How to import a json from a file on cloud storage

2019-02-23 21:42发布

问题:

I am trying to import a file (json.txt) from cloud storage to Bigquery via the api and have errors thrown. When this is done via the web ui, it works and has no errors (I even set maxBadRecords=0). Could someone please tell me what Im doing incorrectly here? Is the code wrong, or do I need to change some settings in Bigquery somewhere?

The file is a plain text utf-8 file with contents as follows: Ive kept to the docs on bigquery and json imports.
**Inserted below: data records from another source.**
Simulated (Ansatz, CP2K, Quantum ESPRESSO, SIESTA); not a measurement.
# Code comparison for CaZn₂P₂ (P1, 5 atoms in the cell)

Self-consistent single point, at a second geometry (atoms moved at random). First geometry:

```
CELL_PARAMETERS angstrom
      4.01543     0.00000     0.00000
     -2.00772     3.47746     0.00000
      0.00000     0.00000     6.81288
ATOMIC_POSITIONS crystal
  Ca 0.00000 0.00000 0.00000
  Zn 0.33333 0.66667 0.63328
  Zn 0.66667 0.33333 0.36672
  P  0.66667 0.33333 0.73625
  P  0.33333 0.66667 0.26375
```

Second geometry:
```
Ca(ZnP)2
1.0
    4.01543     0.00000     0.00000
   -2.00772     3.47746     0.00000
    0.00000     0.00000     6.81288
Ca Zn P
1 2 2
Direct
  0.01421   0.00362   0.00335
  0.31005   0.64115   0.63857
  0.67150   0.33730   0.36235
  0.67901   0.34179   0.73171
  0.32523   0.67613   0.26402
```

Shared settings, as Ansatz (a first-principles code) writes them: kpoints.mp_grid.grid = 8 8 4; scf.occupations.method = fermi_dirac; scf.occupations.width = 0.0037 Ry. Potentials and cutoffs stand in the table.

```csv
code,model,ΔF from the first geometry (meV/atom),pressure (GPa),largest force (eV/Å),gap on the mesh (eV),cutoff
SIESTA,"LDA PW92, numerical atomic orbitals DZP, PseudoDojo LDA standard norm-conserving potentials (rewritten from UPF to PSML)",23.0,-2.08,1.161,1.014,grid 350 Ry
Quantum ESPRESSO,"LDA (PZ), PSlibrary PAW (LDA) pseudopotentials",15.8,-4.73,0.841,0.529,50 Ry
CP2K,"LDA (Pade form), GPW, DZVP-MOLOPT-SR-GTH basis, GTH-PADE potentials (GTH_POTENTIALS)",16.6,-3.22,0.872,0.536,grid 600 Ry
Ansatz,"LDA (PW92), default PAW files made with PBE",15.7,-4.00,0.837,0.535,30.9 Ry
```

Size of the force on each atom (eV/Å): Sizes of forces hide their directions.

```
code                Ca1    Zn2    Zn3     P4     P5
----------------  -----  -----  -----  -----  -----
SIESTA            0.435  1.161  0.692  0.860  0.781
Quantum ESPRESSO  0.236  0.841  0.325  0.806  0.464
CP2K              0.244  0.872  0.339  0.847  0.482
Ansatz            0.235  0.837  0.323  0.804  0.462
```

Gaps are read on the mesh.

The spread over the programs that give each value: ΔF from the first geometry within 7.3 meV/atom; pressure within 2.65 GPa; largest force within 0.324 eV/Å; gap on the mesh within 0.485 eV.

{"person_id":225,"person_name":"John","object_id":1}
{"person_id":226,"person_name":"John","object_id":1}
{"person_id":227,"person_name":"John","object_id":null}
{"person_id":229,"person_name":"John","object_id":1}

and on importing the job throws the following error: "Value cannot be converted to expected type." for every single line.

    {
    "reason": "invalid",
    "location": "Line:15 / Field:1",
    "message": "Value cannot be converted to expected type."
   },
   {
    "reason": "invalid",
    "location": "Line:16 / Field:1",
    "message": "Value cannot be converted to expected type."
   },
   {
    "reason": "invalid",
    "location": "Line:17 / Field:1",
    "message": "Value cannot be converted to expected type."
   },
  {
    "reason": "invalid",
    "location": "Line:18 / Field:1",
    "message": "Value cannot be converted to expected type."
   },
   {
    "reason": "invalid",
    "message": "Too many errors encountered. Limit is: 10."
   }
  ]
 },
 "statistics": {
  "creationTime": "1384484132723",
  "startTime": "1384484142972",
  "endTime": "1384484182520",
  "load": {
   "inputFiles": "1",
   "inputFileBytes": "960",
   "outputRows": "0",
   "outputBytes": "0"
  }
 }
}

The file can be accessed here: http://www.sendspace.com/file/7q0o37

and my code and schema are as follows:

def insert_and_import_table_in_dataset(tar_file, table, dataset=DATASET)
config= {
  'configuration'=> {
      'load'=> {
        'sourceUris'=> ["gs://test-bucket/#{tar_file}"],
        'schema'=> {
          'fields'=> [
            { 'name'=>'person_id', 'type'=>'INTEGER', 'mode'=> 'nullable'},
            { 'name'=>'person_name', 'type'=>'STRING', 'mode'=> 'nullable'},
            { 'name'=>'object_id',  'type'=>'INTEGER', 'mode'=> 'nullable'}
          ]
        },
        'destinationTable'=> {
          'projectId'=> @project_id.to_s,
          'datasetId'=> dataset,
          'tableId'=> table
        },
        'sourceFormat' => 'NEWLINE_DELIMITED_JSON',
        'createDisposition' => 'CREATE_IF_NEEDED',
        'maxBadRecords'=> 10,
      }
    },
  }

result = @client.execute(
  :api_method=> @bigquery.jobs.insert,
  :parameters=> {
     #'uploadType' => 'resumable',          
      :projectId=> @project_id.to_s,
      :datasetId=> dataset},
  :body_object=> config
)

# upload = result.resumable_upload
# @client.execute(upload) if upload.resumable?

puts result.response.body
json = JSON.parse(result.response.body)    
while true
  job_status = get_job_status(json['jobReference']['jobId'])
  if job_status['status']['state'] == 'DONE'
    puts "DONE"
    return true
  else
   puts job_status['status']['state']
   puts job_status 
   sleep 5
  end
end
end

Could someone please tell me what I am doing wrong? What do I fix and where?

Also at some point in the future, I expect to be using compressed files and importing from them- is the "tar.gz" ok for that or do I need to make it a ".gz" only?

Thank you in advance for all help. Appreciate it.

回答1:

You're getting hit by the same thing that a lot of people (including me) have gotten hit by -- you are importing a json file but not specifying an import format, so it defaults to csv.

If you set configuration.load.sourceFormat to NEWLINE_DELIMITED_JSON you should be good to go.

We've got a bug to make it harder to do or at least be able to detect when the file is the wrong type, but I'll bump the priority.